After the explosion, Marines "ran to the rubble and started searching for survivors among the loose hands, heads, legs, arms, and torsos that littered the rubble-strewn ground," Eric Hammel wrote in "The Root: The Marines in Beirut, August 1982 - February 1984."

Survivors and relatives of those killed or injured in the bombing sued Iran under a terrorism exception to the principle of sovereign immunity.

Chief U.S. District Judge Royce Lamberth found Iran and its intelligence agency liable for the terrorist attack in 2007, but the laws at the time did not allow for punitive damages.

Congress responded by tweaking the terrorism exception to allow victims to seek punitive damages against a foreign nation accused of sponsoring terrorism.

The plaintiffs in the Beirut bombing case filed a new claim, this time to retroactively take advantage of the modified laws.

Chief Judge Lamberth ruled that their claims fell under the new terrorism exception to sovereign immunity and were filed "well within" the 10-year statute of limitations.

"Iran and MOIS are responsible for the deaths and injuries of hundreds of American servicemen; are liable for physical, emotional, and pecuniary injuries suffered as a result; and deserve to be punished to the fullest legal extent possible," Lamberth wrote.
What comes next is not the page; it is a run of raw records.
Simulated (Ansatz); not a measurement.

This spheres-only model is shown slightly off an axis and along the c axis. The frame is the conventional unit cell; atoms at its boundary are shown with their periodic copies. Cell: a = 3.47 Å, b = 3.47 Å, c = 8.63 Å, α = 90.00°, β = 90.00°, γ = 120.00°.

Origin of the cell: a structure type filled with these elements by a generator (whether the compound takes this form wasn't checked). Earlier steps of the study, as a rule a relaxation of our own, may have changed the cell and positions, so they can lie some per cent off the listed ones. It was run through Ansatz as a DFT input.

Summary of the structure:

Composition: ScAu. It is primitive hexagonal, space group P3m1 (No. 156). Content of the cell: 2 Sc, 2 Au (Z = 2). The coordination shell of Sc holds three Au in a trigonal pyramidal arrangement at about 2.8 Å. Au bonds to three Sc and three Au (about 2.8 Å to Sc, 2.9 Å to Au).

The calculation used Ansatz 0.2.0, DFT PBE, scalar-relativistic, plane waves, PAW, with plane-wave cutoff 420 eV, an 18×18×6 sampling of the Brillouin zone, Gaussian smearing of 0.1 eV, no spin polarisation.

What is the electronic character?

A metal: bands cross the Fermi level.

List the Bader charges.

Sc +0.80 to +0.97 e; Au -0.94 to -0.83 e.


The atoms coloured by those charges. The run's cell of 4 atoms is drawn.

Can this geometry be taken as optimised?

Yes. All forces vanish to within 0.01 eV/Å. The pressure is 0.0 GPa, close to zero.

He ordered Iran to pay the survivors and their relatives a total of more than $30.6 million, plus almost $61.3 million in punitive damages to the two plaintiffs who survived the bombing.

"The Court sincerely hopes that the compensatory damages awarded today help to alleviate plaintiffs' and intervenors' injuries, and that the punitive damages also awarded inspire Iran to adhere to its professed opposition to terrorism," Lamberth wrote.